Here are a few tips on how to sort the fresh from the fetid and the pure from the impure.
When buying fish
Sunken, dead, and blue-coloured eyes say the fish is not fresh.
If the gills are bright red, the fish is fresh.
Avoid buying if the catch reeks of chemicals like formalin or ammonia.
Check the dal
Pound a handful of dal, mix with a little warm water, and add a few drops of hydrochloric acid. If it turns pink or purple, you can be sure it's mixed with a dye called Metanil Yellow, harmful in food products.

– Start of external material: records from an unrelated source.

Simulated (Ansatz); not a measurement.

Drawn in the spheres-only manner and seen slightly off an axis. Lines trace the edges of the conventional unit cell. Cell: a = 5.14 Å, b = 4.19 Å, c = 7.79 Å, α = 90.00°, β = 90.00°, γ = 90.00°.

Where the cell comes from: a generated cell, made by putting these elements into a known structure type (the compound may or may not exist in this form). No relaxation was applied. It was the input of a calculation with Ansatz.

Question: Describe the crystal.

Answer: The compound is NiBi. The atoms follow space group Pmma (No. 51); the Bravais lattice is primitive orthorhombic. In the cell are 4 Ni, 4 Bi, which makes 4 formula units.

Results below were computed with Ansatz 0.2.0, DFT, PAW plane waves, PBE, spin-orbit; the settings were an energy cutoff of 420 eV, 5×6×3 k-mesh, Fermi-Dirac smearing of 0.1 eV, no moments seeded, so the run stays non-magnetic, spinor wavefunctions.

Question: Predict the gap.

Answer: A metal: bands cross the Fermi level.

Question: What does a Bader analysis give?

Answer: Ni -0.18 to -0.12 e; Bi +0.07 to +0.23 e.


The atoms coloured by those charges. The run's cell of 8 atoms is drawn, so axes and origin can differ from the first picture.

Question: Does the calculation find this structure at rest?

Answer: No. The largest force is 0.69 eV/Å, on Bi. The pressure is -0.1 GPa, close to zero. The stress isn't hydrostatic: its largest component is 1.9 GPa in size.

Adulteration in masala powders
Mix a spoon of masala in a glass of water and add a few drops of iodine mixed with water. If the solution turns blue, be sure your masalas are mixed with starch or are rich in carb sources to jack up the volume.
Contaminated butter, ghee
Melt some ghee or butter. Pour it into a jar and keep in the fridge till it solidifies. If the ghee or butter lies in layers, it’s sure to be mixed with other oils.
Colour in coffee and tea
If tea leaves or dust are mixed with colours, you can watch the colorus going down the glass.
Sprinkle a bit of coffee powder into a glass of water. The good particles always stay on top. If mixed with chicory, they sink to the bottom soon.
Sorting fruits and vegetables
If the banana stem alone looks green, you can smell a rat.
To check for calcium carbide content in mangoes, look for a green colour where the mangoes are kept.
If the mangoes are uniformly yellow, rest assured of carbide presence!
Sugar, oh honey, honey!
Honey is often mixed with sugar syrup
Roll up a bit of cotton lengthwise and dip it in the honey and hold it over a flame. If it burns brightly, the honey is pure. On the contrary, if the flame bursts and spurts, the presence of sugar is there for sure. The spurt occurs because of the presence of water in the sugar syrup.
Colour in foodgrain
Rub some rice in hands that are wet. If the hands turn red and the rice turns white, it's for sure the rice is contaminated with colour.
Pour some lemon extract into rice and if stays red, it's coloured again.
How pure is the milk?
Boil the milk. If it turns pale yellow, tastes mildly bitter and feels jelly-like to the touch, the milk is not pure, but synthetically-made.